Six-year-old Frida (Artigas) is forced to leave Barcelona and her grandparents to live with her uncle Esteve (Verdaguer) and aunt Marga (Casi) in the countryside. Although she’s welcome Frida can’t help but feel Marga resents her presence just a little, as she’s got enough going on raising four-year-old daughter Anna (Robles). This hint of resentment burrows into Frida and she begins to take it out on Anna…


 In her directorial debut Carla Simón explores the world from the viewpoint of a child who has little understanding of what’s happening around her. The opening scenes frame adults in the distance, moving from room to room and just out of earshot, all the while discussing Frida’s future. Nothing is explained to Frida, nor is she consulted, and it’s only by dissecting the details presented that the viewer understands that her parents have died from a mysterious illness. Your heart goes out to her: she’s dumped in with strangers in a strange place and she’s expected to just get on with it, to go and play. When her grandparents do eventually visit Frida races down the road when they leave, pleading with them to take her. It’s an awful moment.


Simón’s style is to hint rather than clarify. At one point Frida nonchalantly takes Anna into the surrounding woods to ‘play a game’ before leaving her there. Later, a frantic search ensues and Frida, not admitting her role in the girl’s disappearance, wanders back to where she left her. It’s only now that Simón reveals, and there’s just a glimpse of this, the river right next to the spot, causing the viewer to squirm uncomfortably. And this is what Simón is after: the dangers of a situation unfolds in stages just like they would to a child.

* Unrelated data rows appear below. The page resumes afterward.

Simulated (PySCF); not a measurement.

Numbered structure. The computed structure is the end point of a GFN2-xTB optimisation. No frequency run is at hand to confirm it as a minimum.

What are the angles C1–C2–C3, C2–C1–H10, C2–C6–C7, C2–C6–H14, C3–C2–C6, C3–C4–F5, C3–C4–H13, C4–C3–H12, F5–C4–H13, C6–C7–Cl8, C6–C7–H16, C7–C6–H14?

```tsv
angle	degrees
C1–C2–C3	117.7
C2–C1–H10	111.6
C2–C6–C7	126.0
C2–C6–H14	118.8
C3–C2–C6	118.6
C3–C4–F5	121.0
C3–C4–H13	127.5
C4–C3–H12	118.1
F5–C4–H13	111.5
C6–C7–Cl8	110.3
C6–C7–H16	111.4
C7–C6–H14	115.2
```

Simón basks in the lazy summer days, allowing the camera to run while the wonderful child actors go about their day, playing games, eating, hanging out. It really taps into the idle summer vibe where the days seems to stretch on and on – fans of the easy-going 'Call Me By Your Name' should gravitate to this for this reason. But while this tone is its attraction it’s also its undoing: not a lot happens here in a rather underpowered narrative; even at a trim 93 minutes the film feels much longer.


A hymn to the fragility and adaptability of children, who are much smarter than we give them credit for, 'Summer 1993' is a tender and intimate affair but it’s not a film one will hurry back to.